Carley Moore is an essayist, novelist, and poet. The Not Wives is her debut novel. (Last year, Mom Egg Review reviewed Moore’s debut essay collection, 16 Pills). The Not Wives, set in New York City just before and during Occupy Wall Street, it is an explicit and gritty yet authentic and unapologetic exploration of issues of womanhood, motherhood, class and wealth in today’s society.

I’m not regular. People think moms are boring and not political, but some of us are broken, queer, crazy, loud, sex-positive poet single mamas so don’t underestimate us or call us regular. (178-79)

Moore braids together the stories of several women: Stevie, a college professor and mother who is going through a divorce (“…I’m just a woman who is no longer a wife. The not wife.”) 105, Mel, her bisexual best friend, who is struggling to find her place in an open relationship, and Johanna, a homeless teenager Stevie meets in the park (“…I am a nearly dead thing, a husk of an earlier version of myself, just like the one who jumped.”) 83.

Sprinkled throughout the book are lyric essays that speak to the collective experience of wives, husbands, and occasionally children.

Both Stevie and Johanna witness a female student, Madison Reilly, commit suicide by jumping off the 8th floor of a campus building, and her story is intertwined as well.

We’d both been witnesses to a girl in transit, passing out of this world and into another. I’d seen her fall from the sky and she’d seen her make contact with the earth. Somehow, I felt this connected us. (58)

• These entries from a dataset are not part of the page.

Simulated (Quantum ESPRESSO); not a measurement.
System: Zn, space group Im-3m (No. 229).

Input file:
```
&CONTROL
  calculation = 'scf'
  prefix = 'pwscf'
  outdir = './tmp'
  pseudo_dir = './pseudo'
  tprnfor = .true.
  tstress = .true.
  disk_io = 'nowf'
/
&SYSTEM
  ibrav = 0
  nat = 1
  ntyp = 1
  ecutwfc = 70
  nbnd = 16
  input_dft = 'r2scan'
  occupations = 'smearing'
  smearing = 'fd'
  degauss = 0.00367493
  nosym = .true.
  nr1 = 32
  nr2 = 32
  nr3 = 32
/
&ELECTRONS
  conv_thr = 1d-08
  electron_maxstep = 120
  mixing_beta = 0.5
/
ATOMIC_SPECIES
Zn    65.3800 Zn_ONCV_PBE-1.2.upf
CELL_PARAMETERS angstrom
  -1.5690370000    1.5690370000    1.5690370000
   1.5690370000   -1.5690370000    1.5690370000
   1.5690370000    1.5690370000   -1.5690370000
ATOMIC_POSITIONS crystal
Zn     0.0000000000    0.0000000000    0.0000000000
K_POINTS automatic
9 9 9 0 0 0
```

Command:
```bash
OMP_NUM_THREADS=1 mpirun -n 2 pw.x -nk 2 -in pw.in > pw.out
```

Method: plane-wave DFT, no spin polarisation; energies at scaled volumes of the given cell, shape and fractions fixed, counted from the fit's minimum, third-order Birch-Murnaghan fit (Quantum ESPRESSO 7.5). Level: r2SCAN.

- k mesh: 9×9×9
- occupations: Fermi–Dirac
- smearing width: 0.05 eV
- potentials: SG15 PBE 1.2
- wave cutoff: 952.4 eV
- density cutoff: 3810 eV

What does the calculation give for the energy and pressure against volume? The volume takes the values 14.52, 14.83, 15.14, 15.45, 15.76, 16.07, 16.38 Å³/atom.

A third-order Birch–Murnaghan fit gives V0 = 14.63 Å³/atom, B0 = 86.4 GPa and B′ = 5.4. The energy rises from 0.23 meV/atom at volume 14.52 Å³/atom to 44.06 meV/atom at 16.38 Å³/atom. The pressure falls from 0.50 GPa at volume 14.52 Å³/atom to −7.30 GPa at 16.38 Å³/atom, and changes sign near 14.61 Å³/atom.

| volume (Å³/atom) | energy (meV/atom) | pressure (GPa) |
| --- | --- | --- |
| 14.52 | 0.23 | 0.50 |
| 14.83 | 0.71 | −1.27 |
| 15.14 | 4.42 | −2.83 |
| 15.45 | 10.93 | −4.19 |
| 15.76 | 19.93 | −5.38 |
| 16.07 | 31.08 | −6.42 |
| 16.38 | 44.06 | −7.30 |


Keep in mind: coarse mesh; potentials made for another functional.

As a former single mother, there was so much I related to in this book, from the quotidian details to the weird dichotomy of shared parenting—when you have your kid, you are in full-on mom mode, but when your ex has them, you have a single adult life, free to go to bars or protests until all hours. I’ve never seen a novel explore this aching yet liberating contradiction.

On the days when Sasha was with Aaron, I could go anywhere and do anything. I didn’t have to ask permission, figure out childcare, be home at a certain hour, or even check in with anyone. (190)

Moore also captures the heartbreak, anxiety, and terror that I personally experienced as a single mother. I’ve never felt so seen in literature.

In my nightmare, we are paperless, wandering, searching.
In my nightmare, the children get separated from their parents.
In my nightmare, there are camps everywhere.
In my nightmare, there are bombs.
In my nightmare, we are alone.
In my nightmare, I am not a good mother.
In my nightmare, I do not find shelter for us.
In my nightmare, I cannot free other people’s babies from cages.
In my nightmare, I am falling, always falling.
In my nightmare, I cannot reach her and she falls too.
In my nightmare, there is never a net.
In my nightmare, I am the phoenix of anxiety and worry, and I destroy us all. (36)

Moore’s language itself is poetic and beautiful, the phrasing lyrical and poignant.

I made a list of lost things. My marriage. A husband. The earliest version of him—that young man who once loved me so. Dead and gone, or at least lost to me. A girl who jumped. My apartment. Not yet, but soon. (151-152)

Stevie is the mother of everyone.

Your job in this dorm and as a teacher is to keep students from jumping, I thought. It’s to make them care enough about something—writing, a book, me, my kid, a lover, a movie, a poem—so that they don’t give up. (68)

Yet Stevie is allowed to be “both strong and broken” (110), as Johanna describes her. This reminds me of a friend’s words from my own single mama days that became my mantra: “I am so fucked up and beautiful.” This to me is the beauty of this book. The women are wounded, strong, fierce, self-doubting, always authentic and brazenly laid bare.

Sex is not written about through cagey euphemisms, but rather with full disclosure that I haven’t seen in a work of literary fiction before, and I found this revolutionary. In my opinion, social media portrays mothers as asexual bodyless creatures, without physical needs beyond coffee, wine and chocolate. Moore’s female characters are unapologetically human, with bodies and desires. The same goes for her queer characters—they are flawed, complicated, and fully formed.

Moore is one of the most exciting recent voices in feminist literature, and The Not Wives is a must-read for any divorced parent.

The Not Wives by Carley Moore
Feminist Press, 2019, 368 pages, $17.95 [paper] ISBN: 9781936932689


Lara Lillibridge is the author of Mama, Mama, Only Mama (Skyhorse, 2019), Girlish: Growing Up in a Lesbian Home (Skyhorse, 2018) and co-editor of the anthology, Feminine Divine: Voices of Power and Invisibility (Cynren Press, 2019).